None of us would claim that it is okay for a middle-aged businessman to have sex with an abused 13-year-old girl. Yet it happens, in any American city, every day.
According to the FBI, the sex trafficking industry in the United States is a multibillion-dollar industry, in which traffickers target, manipulate, and torture a steady supply of vulnerable children into submission. The average age of those forced into trafficking is 12 to 14 years old. The industry is actually growing because of the ease with which the Internet connects buyers to their “menus.”
As one police officer said, “ordering a child [for sex] is as easy as ordering pizza.”
The increasing demand leads to greater efforts by traffickers to increase supply. Since the life span of trafficking victims is about seven years — the death rate is incredibly high — traffickers are continually looking for new vulnerable youth to exploit.
Trafficking is considered the second most lucrative crime behind only drugs, and is the fastest growing. And yet… it is barely a topic of conversation.
- Why isn’t there a bigger outcry when a 45-year-old youth minister is arrested for going to a motel to have sex with a girl advertised as a 14-year-old prostitute?
- Aren’t we horrified to learn that a family network of men and women targeted homeless and mentally challenged girls and forced them to have sex with an average of five men every night?
- Why did no one tell when an employee at a technology firm found 30 young girls over three years to sell to coworkers for sex?

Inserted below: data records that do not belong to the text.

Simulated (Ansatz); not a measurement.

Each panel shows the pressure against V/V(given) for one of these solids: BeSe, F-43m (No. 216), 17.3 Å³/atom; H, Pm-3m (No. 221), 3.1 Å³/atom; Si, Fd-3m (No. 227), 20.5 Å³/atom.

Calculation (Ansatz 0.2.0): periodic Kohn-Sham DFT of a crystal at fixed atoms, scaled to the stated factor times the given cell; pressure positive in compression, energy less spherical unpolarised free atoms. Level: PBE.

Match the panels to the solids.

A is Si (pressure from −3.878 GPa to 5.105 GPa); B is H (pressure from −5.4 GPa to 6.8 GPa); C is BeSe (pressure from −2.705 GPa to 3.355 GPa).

The basic facts are available for people to be outraged and inspired to act — but, as with most overwhelming and complex issues, people must be drawn to the story if those facts are to do some good.
Why We Need New Storytelling to Help Spread the Word
- Some believe trafficking only affects youth in other countries… other states…. other cities.
- Some believe trafficking only occurs in tough urban neighborhoods but “not here.”
- Some believe sex buyers are “men being men,” or are a narrow group of depraved, uneducated and lonely men — and have a hard time believing that businessmen and politicians and laborers and doctors at conventions and sporting events and oil fields are using victims.
- Some believe youth “choose” to prostitute themselves for “easy money” simply because they want to support drug habits and “there is nothing we can do for them.”
- Some believe runaways, homeless individuals, mentally/emotionally vulnerable, and impoverished mothers make a conscious decision to use “survivor sex” as a legitimate method to get food and shelter.
- Some believe those who “choose” this “profession” have other options if they only looked harder… and that it is not society’s job to stand up for their health and welfare. The thinking is, “if they wanted to get help” — or escape from an abusive home environment, or trust an adult with the shame of being trafficked by an adult they mistakenly trusted first — they could.
Sex trafficking is a very unpleasant but ‘normalized’ aspect of our culture. It is easiest for most of us to expect the victim to be responsible for what happens to them — without understanding how it happens, and who knows how to manipulate them to make money from their servitude.
Even legislators and law enforcement have to be trained to understand this issue if they are to step in and act.
What Is the Collective Impact : ME campaign?
This project explains how traffickers do what they do, in order to help undermine the societal ignorance, misperceptions, and silence that enables the industry to thrive under the radar.
I am based in Minneapolis/St. Paul, one of the U.S.’s top centers of trafficking — where a strong coalition has come together to better understand survivor stories; train advocates, hotel workers and police officers; and create best practices — and deal with difficult complexities — in this fight.
The mission of the Collective Impact ME campaign is to further empower the critical mass of individuals and organizations now gathering to combat trafficking, using skilled story-tellers to share the stories of survivors, traffickers and buyers — as well as the people who are learning how to rescue, help and empower victims.
Goals of this Collective Impact : ME campaign
1) raise consciousness about who traffickers are and how they do what they do;
2) help reduce demand by spotlighting the conditions victims are subjected in order to feed their need;
3) make members of the general community much more aware, so it becomes harder for trafficking victims to be hidden and transported in plain sight;
4) enhance funding and outcry by the public so survivors can be served far better than they currently are.
“This country has more animal shelters than shelters for exploited children.”